Mush Rush


near dawson city — To misquote Robert Service, strange things are done in the midnight sun by the men who moil for mushrooms. One such man told me he picks in the nude, because it’s easier to wash charcoal off your body than off your clothes; another typically picks for forty-eight hours non-stop; and yet another says he can tell when he’s close to a good site because he gets what he calls “a mush rush.”

Such pickers talk about the mushroom in question—the morel—in much the same way as prospectors talk about gold, using phrases like “motherlode” and “a real bonanza” to describe their quarry. This isn’t surprising, since in a good year a pound of dried morels will bring $100 or more on the European market. Once they’ve been rehydrated, these prized mushrooms will grace a particularly expensive menu item in a five-star French or German restaurant.

That expensive dish will owe its existence to, in all probability, global warming. Due to hot, dry weather during the summer of 2004, wildfires raged across the Yukon, burning 17,000 square kilometres of boreal forest. Says one resident of Dawson City: “Even people who weren’t smoking were blowing out smoke, they’d inhaled so much from the fires.”

This same person admits that in his greedier moments he might be thinking, “Burn, baby, burn,” since forest fires accelerate the growth of morels. The reason is not exactly clear. Something about fire-related nutrients or disruptions in the soil inspires the mycelium (the mushroom’s vegetative portion) to send up biblical numbers of fruiting bodies. Thus a veritable stampede of pickers arrives in the Yukon the summer after a big forest-fire year. Many of them leave with impressive bulges in their billfolds.

Now it’s the summer of 2005. Outside Dawson, on the Klondike Highway, and on backcountry mining roads, there are buying depots with signs that advertise “Top $ for Mushrooms.” Late in the day, pickers begin dropping by these depots with baskets of their bounty. Before you see the pickers, you can smell their aroma, a pungent amalgam of burnt forest, sweat, and bug dope.

Some have tales of woe to tell. One woman lost her glasses, after which, she says, “I did my picking by Braille.” The Braille method doesn’t seem to impress the buyer, a man who goes by the sobriquet Psycho Pete. He finds a number of “blowouts” (mashed, soggy, or otherwise worthless specimens) in the woman’s baskets and flings them against the wall of his drying shed. “We call these ammo,” he observes.

But many of the pickers are doing quite well. Buyers are paying $6 a pound for “wet” (fresh) specimens, and at a depot near Dawson a soot-covered man with a ponytail has just pocketed $910, not bad for eight hours of picking. Upon being asked where he found his mushrooms, the man fakes an Indian accent, saying, “No Tell’um Creek.”

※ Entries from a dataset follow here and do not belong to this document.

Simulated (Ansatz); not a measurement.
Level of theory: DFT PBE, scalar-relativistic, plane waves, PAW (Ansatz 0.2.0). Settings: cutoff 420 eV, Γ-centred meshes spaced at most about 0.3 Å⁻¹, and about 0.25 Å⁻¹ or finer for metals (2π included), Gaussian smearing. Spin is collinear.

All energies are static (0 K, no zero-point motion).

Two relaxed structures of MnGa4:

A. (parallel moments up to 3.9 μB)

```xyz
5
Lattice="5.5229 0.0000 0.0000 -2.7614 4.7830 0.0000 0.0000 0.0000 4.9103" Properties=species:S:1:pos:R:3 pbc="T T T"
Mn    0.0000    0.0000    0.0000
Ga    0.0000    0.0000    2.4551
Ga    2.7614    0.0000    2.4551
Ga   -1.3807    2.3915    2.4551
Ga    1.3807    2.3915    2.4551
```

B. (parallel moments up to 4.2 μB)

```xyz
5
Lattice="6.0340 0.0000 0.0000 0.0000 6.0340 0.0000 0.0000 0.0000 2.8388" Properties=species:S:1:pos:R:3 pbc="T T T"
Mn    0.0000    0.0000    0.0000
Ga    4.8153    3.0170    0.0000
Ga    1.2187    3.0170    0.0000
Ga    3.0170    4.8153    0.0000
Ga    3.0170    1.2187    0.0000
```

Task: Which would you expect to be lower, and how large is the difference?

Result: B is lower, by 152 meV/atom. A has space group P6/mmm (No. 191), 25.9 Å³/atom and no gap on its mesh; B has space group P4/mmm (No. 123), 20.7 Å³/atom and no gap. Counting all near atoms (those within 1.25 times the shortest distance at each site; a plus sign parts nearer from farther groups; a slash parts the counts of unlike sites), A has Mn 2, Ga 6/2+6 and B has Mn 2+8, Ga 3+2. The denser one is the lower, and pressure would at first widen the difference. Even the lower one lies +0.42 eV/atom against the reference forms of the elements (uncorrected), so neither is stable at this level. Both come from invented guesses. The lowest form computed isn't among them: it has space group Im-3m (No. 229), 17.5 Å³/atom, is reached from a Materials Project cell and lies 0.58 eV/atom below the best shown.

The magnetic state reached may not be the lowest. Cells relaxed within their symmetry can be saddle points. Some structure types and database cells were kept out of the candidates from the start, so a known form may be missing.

Such reticence is not surprising. Just as in the gold rush days, when no miner in his right (or at least his sober) mind would reveal the whereabouts of his claim, a morel picker regards everyone as a potential raider of his burn site. This isn’t simply paranoia. Most of the 2004 fires occurred on Crown land, so every man, woman, and child is indeed a potential raider of one’s burn site.

And just as in the gold rush, nobody seems to use their actual name. If you hang around the buying depots, sooner or later you’ll run into such luminaries as Ivan the Terrible, Klondike Mike, Nancy the Pig, Bugeye Bob, and Captain Carl. One remarkably dishevelled picker, who calls himself Grizzly Spasms, says, “Outlaws never give their real names. Let’s say you’re on the run or wanted for child support. This is the only job you can get. You don’t need papers, a driver’s licence, or a credit card. It’s cash up front, no questions asked. Best of all, you don’t pay taxes ‘cause nobody knows how much you’ve made… and, of course, nobody knows your name.”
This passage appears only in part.